GrainLearning / grainLearning

A Bayesian uncertainty quantification toolbox for discrete and continuum numerical models of granular materials, developed by various projects of the University of Twente (NL), the Netherlands eScience Center (NL), University of Newcastle (AU), and Hiroshima University (JP).
https://grainlearning.readthedocs.io/
GNU General Public License v2.0
9 stars 1 forks source link

in Windows wandb doesn't generate latest-run #35

Open luisaforozco opened 1 year ago

luisaforozco commented 1 year ago

When trying to merge RNN to GrainLearning the CI/CD showed that the all tests were passing for linux, macOS but not for windows. I debugged it in a windows machine and found that the issue comes from wandb (see reported issue). The error is specifically at unit test test_rnn_model.py/test_train when:

assert Path("wandb/latest-run/files/model-best.h5").exists()

Indeed, in windows, the simlink to latest-run is not automatically created by wandb.

Other options, provided by wandb, to access the files of the latest run include:

A dirty option is to manually search for the latest folder, but this seems hard to generalize across platforms: unix and win32. Including a variable platform might be an option, but it comes at a cost: complexification of the code and maintance of such code is more prone to errors.

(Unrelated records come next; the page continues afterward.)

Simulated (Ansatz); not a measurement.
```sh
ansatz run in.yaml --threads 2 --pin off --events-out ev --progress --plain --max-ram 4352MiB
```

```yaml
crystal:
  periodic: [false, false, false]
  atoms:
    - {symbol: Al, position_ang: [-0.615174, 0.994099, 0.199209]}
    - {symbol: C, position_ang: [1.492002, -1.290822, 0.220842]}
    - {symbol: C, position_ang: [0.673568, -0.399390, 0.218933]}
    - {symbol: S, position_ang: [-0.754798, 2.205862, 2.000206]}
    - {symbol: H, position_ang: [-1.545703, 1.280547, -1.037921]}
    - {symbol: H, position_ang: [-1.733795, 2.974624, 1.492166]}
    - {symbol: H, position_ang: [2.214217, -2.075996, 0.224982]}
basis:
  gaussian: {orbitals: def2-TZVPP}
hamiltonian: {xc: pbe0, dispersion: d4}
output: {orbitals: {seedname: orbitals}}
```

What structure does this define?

luisaforozco commented 1 year ago

I have added a decorator to test_train so that is skipped if on windows: sys.platform=='win32'. Debugging this, I also found that keras models created and saved in macOS cannot be loaded in windows, but a model created and saved in windows can be loaded in windows. Thus, I deactivated the check for loading a full model, which is of course not ideal...

luisaforozco commented 1 year ago

I've created branch test_windows_wandb_simlink, to try a few things that wandb maintainers suggested. Specifically: wandb.init(settings=wandb.Settings(symlink=True)) But only for windows, since for other platforms such setting is not necessary. It seems that now folder latest-run exists but I got now a new error:

PermissionError: [WinError 32] The process cannot access the file because it is being used by another process: 'wandb\\debug-cli.runneradmin.log'

Such error message is triggered when trying to remove wandb folder. I tried adding if sys.platform=='win32': wandb.finish(), but I still get the error message.

luisaforozco commented 1 year ago

After a lot of research on this issue I come to the conclusion that in wandb framework debug-cli.{user_name}.log is not closed properly until the python process is finished. This is of course not a problem in unix, but in windows is not possible to delete the folder containing such file. This is particularly annoying in the unit tests because the teardown (deleting created folders and files) cannot be completed. A possible solution is to not delete wandb folder in the windows case, but this means that windows users running the tests will get this weird wandb folder. In the case of the github runners that will not be a problem. I also tried wandb sync --clean-force but that would throw an error if the user is not logged in, and possibly pollute the wandb workspace.